Speaker 1: Weiyao Wang
Weiyao Wang is a Research Engineer at Meta MSL dedicated to giving AI a 3D reasoning of the physical world. An alumnus of Duke University, Weiyao has authored numerous high-impact papers at CVPR, ICCV, and NeurIPS, focusing on 3D and multi-modal. He is a core contributor on SAM 3D, a generative framework that breaks the “data barrier” for 3D object reconstruction.

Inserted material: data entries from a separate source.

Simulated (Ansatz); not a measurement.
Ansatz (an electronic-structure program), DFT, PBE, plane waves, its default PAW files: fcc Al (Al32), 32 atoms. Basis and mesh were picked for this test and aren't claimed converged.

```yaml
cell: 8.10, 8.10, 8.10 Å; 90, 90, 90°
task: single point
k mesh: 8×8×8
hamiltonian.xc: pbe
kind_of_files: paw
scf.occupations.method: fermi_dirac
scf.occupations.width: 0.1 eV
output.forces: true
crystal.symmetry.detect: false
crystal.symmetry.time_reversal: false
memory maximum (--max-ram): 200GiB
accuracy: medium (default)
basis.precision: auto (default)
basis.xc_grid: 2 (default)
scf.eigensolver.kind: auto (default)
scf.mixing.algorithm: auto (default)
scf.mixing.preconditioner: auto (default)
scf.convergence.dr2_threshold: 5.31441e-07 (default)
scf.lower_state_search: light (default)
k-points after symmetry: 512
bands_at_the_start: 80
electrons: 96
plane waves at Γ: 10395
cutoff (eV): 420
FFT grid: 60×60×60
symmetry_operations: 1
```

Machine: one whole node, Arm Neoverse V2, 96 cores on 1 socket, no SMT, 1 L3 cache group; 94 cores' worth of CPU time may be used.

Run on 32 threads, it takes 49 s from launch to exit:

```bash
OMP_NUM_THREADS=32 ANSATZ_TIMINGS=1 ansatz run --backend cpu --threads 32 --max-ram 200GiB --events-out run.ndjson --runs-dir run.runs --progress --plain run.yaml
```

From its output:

Abstract 1: SAM 3D: 3Dfy Anything in Images
The Segment Anything Model (SAM) revolutionized 2D computer vision by providing a foundation for universal image segmentation. However, our physical world is inherently 3D, and the “data barrier” for high-fidelity 3D reconstruction has long hindered the development of a similarly universal 3D foundation model. In this talk, I will present SAM 3D, a generative framework capable of “3D-fying” any object within a single natural image. Unlike previous methods that struggle with occlusion and scene clutter, SAM 3D predicts geometry, texture, and layout with unprecedented robustness. I will detail our human-and-model-in-the-loop pipeline that allowed us to scale 3D data annotation to new heights, and our multi-stage training framework that aligns synthetic pretraining with real-world complexity. With a 5:1 win rate in human preference tests over state-of-the-art baselines, SAM 3D marks a significant step toward visually grounded 3D reconstruction in the wild.
Speaker 2: Xitong Yang
Xitong Yang is a Research Scientist at Meta MSL, working on 3D human pose estimation and fine-grained video understanding. He received his Ph.D. in Computer Science from the University of Maryland, and has published papers on large-scale video understanding and multimodal learning on top-tier venues such as CVPR, ECCV, etc. Xitong is one of the core contributors of SAM 3D Body.
Abstract 2: SAM 3D Body: Robust Full-Body Human Mesh Recovery
Human mesh recovery aims to reconstruct detailed 3D human shape and pose from images, yet remains challenging under real-world conditions. In this talk, I’ll present SAM 3D Body (3DB), a promptable model for single-image full-body 3D human mesh recovery that achieves state-of-the-art accuracy and strong in-the-wild generalization across body, hands, and feet. 3DB is the first regression-based model built on Momentum Human Rig (MHR), a new parametric mesh representation that decouples skeletal structure from surface shape. The model adopts an encoder–decoder architecture and supports prompt-guided inference with 2D keypoints and masks, enabling interactive control in the spirit of the SAM family. I’ll cover the large-scale data engine behind 3DB—including hard example mining and a multi-stage annotation pipeline—followed by architectural details and evaluation results on both internal and external benchmarks.